I have HPA for my Kubernetes-deployed app with cluster autoscaler. Scaling works properly for both pods and nodes, but during production load spikes I see a lot of 502 errors from ALB (aws-load-balancer-controller).
It seems like I have enabled everything to achieve zero-downtime deployment / scaling:
readinessProbe:
httpGet:
path: /_healthcheck/
port: 80
* pod readiness gate [is enabled](https://kubernetes-sigs.github.io/aws-load-balancer-controller/v2.2/deploy/pod_readiness_gate/)
* ingress annotation uses `ip` target type
alb.ingress.kubernetes.io/target-type: ip
* healthcheck parameters are specified on the ingress resource
alb.ingress.kubernetes.io/healthcheck-path: "/healthcheck/" alb.ingress.kubernetes.io/healthcheck-interval-seconds: "10"
but that doesn't help.
How to properly debug this kind of issue and which other parameters should I tune to completely eliminate 5xx errors from my load balancer?
Here's a list of some extra things that I've added to my configuration alongside those mentioned above
preStop
hooklifecycle:
preStop:
exec:
command: ["/bin/sleep", "30"]
termination grace period on a pod terminationGracePeriodSeconds: 40
(sleep time from the above + 10-15 seconds)

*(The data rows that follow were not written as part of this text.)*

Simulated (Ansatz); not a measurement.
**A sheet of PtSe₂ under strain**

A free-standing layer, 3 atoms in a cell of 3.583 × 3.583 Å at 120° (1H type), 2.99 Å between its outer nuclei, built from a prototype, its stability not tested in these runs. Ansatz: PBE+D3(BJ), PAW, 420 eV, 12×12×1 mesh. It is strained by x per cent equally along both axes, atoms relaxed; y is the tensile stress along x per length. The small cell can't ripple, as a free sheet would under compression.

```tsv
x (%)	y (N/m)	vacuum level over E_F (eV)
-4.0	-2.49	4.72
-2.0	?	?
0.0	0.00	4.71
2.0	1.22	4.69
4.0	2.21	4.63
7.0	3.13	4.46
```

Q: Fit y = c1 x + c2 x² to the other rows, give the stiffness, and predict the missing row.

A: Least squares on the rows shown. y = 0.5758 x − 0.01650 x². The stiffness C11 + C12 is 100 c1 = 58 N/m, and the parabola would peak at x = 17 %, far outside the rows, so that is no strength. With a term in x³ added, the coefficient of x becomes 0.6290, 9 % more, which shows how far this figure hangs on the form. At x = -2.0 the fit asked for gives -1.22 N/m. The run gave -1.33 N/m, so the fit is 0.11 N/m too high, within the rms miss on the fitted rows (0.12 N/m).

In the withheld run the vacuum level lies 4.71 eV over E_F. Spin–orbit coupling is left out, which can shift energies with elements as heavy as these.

tune deregistration delay value on a target group by setting
alb.ingress.kubernetes.io/target-group-attributes: deregistration_delay.timeout_seconds=30
this annotation on an ingress resources. Usually the value should match your timeout on backend webserver (we don't want to have a target around more than it requires for the longest possible request to finish).
The main idea behind this tuning is to make sure changes of the Pods state have enough time to propagate to the underlying AWS resources, so traffic is no longer routed from ALB to the pod within target group that has been already marked as terminated/unhealthy by k8s.
P.S. Make sure to always have enough pods to handle incoming requests (this is especially important for synchronous workers when doing rolling redeploy). Consider lower values for maxUnavailable
and higher values for maxSurge
in case your cluster/worker nodes have the capacity to allocate these extra pods. So if your pod handles 100 reqs/min on average on your load is 400 reqs/min make sure num of replicas
- maxUnavailable
> 4 (total reqs / reqs per pod)